I am so grateful to have known this experience; to have been fortunate enough to build this home and live there for as long as we did. 

There is always good.  There is always not so good.

This is where I sit today.   Right in the middle, deciding which road to believe in and move forward with. Yikes.
--
As I do this, we are also placing my high class, beautiful and elegant 92 year old aunt who has been among many of my posts in hospice care. (She'd be very happy with this description of her!)  She has lost the battle with the physical self.  She has had a heart attack and has renal failure.  I have been dealing with this for a few days and I wanted to honor her and my silence of same is one way of honoring her.  It is okay to have some private matters in one's life.  It is not okay or helpful (to me) to not be true to what is.

So, as I sit with my Pennsylvania home on the market and the inevitable loss of my loving aunt, I am in a place of loss, sadness, feeling alone, feeling unsettled and grief.

If I were to look for the good in it.... My aunt has had 92 wonderful (91 really - the last year has been hard on her) years that she lived the way she wanted to live.  She was never married, never had children, worked til she was 72 from the age of 17 and provided for herself beautifully; traveled the world; loved me and all of her family (and we her) and was 'too young for a retirement home' at the age of 92.  She is loved by many.  I am honored to call her my aunt and to have known such a brilliant, independent, strong, caring woman.  One of her favorite sayings was "This too shall pass".  I just want her suffering to stop.  I want her to have her dignity back and to be relaxed and know as much peace as possible.  This is what I know hospice can provide for her last days here on Earth as a human being.

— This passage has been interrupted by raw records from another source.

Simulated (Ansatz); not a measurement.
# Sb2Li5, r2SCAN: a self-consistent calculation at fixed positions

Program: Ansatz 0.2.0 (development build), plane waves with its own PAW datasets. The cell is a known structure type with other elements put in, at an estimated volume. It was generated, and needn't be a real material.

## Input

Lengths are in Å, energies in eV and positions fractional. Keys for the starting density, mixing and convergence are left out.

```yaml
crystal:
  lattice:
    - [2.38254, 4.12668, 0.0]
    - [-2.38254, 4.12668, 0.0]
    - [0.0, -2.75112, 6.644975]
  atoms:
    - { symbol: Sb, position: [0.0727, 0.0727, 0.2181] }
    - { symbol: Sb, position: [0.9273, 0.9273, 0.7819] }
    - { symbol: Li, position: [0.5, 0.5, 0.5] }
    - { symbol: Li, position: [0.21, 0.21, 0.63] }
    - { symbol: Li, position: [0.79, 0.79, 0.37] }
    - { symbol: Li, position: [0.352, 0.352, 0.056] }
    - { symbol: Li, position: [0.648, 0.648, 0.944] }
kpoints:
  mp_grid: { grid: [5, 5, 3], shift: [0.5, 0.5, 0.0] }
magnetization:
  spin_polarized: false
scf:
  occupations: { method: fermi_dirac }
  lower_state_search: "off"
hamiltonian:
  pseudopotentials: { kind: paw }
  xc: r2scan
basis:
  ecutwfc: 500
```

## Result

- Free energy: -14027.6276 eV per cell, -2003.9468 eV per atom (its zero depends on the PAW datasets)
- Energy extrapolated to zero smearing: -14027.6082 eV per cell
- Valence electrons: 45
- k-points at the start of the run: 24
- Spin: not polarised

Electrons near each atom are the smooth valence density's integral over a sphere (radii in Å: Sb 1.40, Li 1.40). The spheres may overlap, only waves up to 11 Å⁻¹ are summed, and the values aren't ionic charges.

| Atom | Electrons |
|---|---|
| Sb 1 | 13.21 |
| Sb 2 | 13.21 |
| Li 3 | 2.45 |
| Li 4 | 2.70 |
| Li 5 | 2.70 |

Good side of the house sale - This I am choosing to compare when I'm a bit less tired because I mentally have had enough for today.

So, while everything is marketable in this world - people's genius', houses, events, items, and even words --  careful what you wish for.....  be happy for today.....   and trust the process of change and of life.

May you know your true brilliant marketability and never sell yourself short.   Ha.